Reprinted with permission.

"Apparently no single person on Wall Street knew about these six earlier blow-ups. If they had, they would have held back," Robert Wright, financial historian at New York University 's Stern School of Business.

"They all happened for the same reason and that is the same reason that the seventh one blew up: the originators had incentives to make as many mortgages as quickly as possible and not to really care about the borrowers' long-term ability to pay."

To prevent future housing crashes, analyst suggestions run the gamut from returning to more community-focused financial institutions to market mechanisms to prevent bubbles from developing.

Meanwhile, lawmakers in Washington are scrambling to find remedies for the high-risk loans that were repackaged into complex securities and sold to investors.

Securitization is nothing new

Mortgage securitization appeared in six different forms between 1870 and 1940, according to research by Kenneth Snowden, associate professor of economics at the University of North Carolina at Greensboro . Each time the market for mortgage-backed securities grew rapidly for a few years and then collapsed.

In all of the breakdowns, the willingness of bankers and agents to write loans that never should have been made played a crucial role.

"In securitization, what you have are originators who are really very distinct from the ultimate holders of the risk," Snowden tells Reuters. "How are the incentives maintained through that chain to maintain good credit quality?” he asks. “That's key, and that's what's proven to be difficult to do," says Snowden.

Look to George Bailey

In the 1946 film "It's a Wonderful Life," leading man James Stewart demonstrated the valuable link between lender and borrower in the film's bank-run scene. Here, protagonist George Bailey convinces small-town depositors to stick with the local building and loan society he runs.
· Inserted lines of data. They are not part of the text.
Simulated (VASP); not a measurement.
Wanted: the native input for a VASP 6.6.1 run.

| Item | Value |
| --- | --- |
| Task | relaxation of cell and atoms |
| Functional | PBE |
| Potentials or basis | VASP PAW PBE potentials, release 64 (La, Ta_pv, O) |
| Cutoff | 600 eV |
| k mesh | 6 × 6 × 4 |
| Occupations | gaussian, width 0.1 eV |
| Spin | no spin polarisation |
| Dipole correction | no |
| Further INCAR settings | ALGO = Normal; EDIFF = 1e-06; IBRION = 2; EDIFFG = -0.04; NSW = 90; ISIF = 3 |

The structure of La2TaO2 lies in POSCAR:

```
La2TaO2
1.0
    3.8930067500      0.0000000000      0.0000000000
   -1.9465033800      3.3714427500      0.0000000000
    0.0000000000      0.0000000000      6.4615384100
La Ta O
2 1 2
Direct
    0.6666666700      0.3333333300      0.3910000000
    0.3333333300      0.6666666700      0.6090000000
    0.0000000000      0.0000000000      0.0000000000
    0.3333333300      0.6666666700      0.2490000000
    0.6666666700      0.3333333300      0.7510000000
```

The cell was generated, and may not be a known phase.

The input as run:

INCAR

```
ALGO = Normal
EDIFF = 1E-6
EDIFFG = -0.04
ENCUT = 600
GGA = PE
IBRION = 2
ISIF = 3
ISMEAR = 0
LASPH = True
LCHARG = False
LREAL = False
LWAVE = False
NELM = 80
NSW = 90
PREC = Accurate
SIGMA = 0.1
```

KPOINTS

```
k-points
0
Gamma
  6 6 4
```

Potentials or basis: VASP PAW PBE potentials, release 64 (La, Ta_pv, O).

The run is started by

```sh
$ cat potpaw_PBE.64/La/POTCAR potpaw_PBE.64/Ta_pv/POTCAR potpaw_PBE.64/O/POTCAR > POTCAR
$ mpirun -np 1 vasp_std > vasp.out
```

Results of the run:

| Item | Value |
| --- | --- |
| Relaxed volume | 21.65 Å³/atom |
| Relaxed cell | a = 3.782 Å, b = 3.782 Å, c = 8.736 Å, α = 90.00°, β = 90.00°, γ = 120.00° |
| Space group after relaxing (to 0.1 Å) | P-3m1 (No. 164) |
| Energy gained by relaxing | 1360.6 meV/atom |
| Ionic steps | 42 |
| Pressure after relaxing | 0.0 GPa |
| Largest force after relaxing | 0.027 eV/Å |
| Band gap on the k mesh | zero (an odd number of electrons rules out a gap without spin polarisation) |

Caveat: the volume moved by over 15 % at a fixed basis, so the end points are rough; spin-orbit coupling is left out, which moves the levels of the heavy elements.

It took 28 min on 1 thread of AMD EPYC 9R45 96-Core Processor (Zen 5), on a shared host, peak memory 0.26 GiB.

Bailey's clinching argument is that they know their money is safe because they have loaned it to other residents of Bedford Falls . The community building and loan survives because the investors know who they're underwriting. "That's the scene where he explains basically the philosophy and rationale of community banking," says Wright.

Fast-forward to the latest debacle and ask whether investors have the same confidence. The answer is a resounding "no," expressed in loss of confidence throughout the global financial system.

The credit crunch shows the virtues of a community-based financial services system, says Wright, where financial institutions operate locally, originate their own loans and tend to hold onto the debts as investments. "They know their borrowers," he adds.

Greater emphasis on this approach may also help lay the foundations for a more stable housing market in the future. Currently, however, the main burden is on regulators and financiers to figure out the conundrum that has undone so many U.S. mortgage booms.